Curious: The Desire to Know and Why Your
Depends On It by Ian Leslie
Basic Books; 2014; 240 pp
Reviewed by Megan Turner


“We have the tendency to prioritize puzzles over mysteries, because we know they can be solved. The question ‘Where is Osama bin Laden?’ was a puzzle, and when it was solved there was great jubilation. ‘How best to combat Islamist terrorism?’—arguably a much more important question—is a mystery, but it receives far less attention among the public and in the media because it is so complex and seemingly intractable.”

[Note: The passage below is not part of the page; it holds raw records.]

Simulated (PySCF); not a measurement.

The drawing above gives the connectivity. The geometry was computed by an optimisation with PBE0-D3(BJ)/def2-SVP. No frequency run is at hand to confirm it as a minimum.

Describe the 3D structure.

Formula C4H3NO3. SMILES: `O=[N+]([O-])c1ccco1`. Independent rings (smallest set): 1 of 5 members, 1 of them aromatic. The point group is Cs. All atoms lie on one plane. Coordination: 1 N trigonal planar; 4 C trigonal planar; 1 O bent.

Ian Leslie’s Curious is difficult to put down. Fascinating from start to finish, the nonfiction piece is fundamentally a thesis paper on curiosity and its essentiality to human development—yet it reads almost like a thriller, exploring this idea from every possible angle in a way that is both engaging and well … curious.

Leslie’s main idea is that curiosity, while sometimes more present in certain people, is a fluid trait that needs to be stoked and nurtured in order to exist. He classifies curiosity into three types: diversive, epistemic, and empathic curiosity. Diversive curiosity is the kind that most people have and involves a more superficial interest in events or objects. While this type of curiosity is useful, epistemic curiosity is arguably the more important of the two. It involves a deeper understanding of a situation or an idea. Without this type of curiosity, Leslie argues, people and their organizations cannot advance. The third type, empathic curiosity, involves an interest in the feelings of others. It, too, is essential to lifelong learning and is a subject Leslie also broaches in his work.

Curious explores the difference between puzzles and mysteries, showing the reader how mysteries are essential to life. Mysteries are what keep us occupied with sometimes unanswerable questions that continue on even after we has “solved” one aspect of the problem. Mysteries spark new ideas and provide insights that can only be found by asking, “Why?”

Leslie also discusses the importance of education and why it is essential to curiosity. Children cannot just be taught how to think, Leslie argues, their brains also need to be filled with seemingly useless facts so that they may later use this material at an advanced level.

In one particularly illuminating passage, Leslie shares an anecdote, which he draws from Paul Tough’s How Children Succeed. The story is about a young boy named James who excelled at chess despite attending a generally low-achieving public school in Brooklyn. Although James was clearly intelligent, his breadth of knowledge was limited. While his teacher tried to prepare him for an exam to gain entrance into an elite school, James was ultimately unable to perform on this test.

Writes Leslie, “James failed to gain entry to Stuyvesant, whose best chess players would have been no match for him, not because he lacked curiosity, or grit, or intelligence. He failed because, unlike middle-class kids, he hadn’t been ‘stuffed with information’ from an early age.”

Leslie ends the book with seven steps on how to maintain curiosity, including being a “thinkerer” and becoming a “foxhog,” or an expert in a few areas with a broad understanding and interest in many things.

The author does an excellent job at providing clear examples, but Leslie’s book ultimately succeeds because it is sharp, fresh, and extremely well written. I believe it is the sort of concise yet meaningful work that many of the innovators he references would ultimately approve of. Leslie’s Curious is a fun, illuminating read. My only advice: purchase a copy and start reading right away.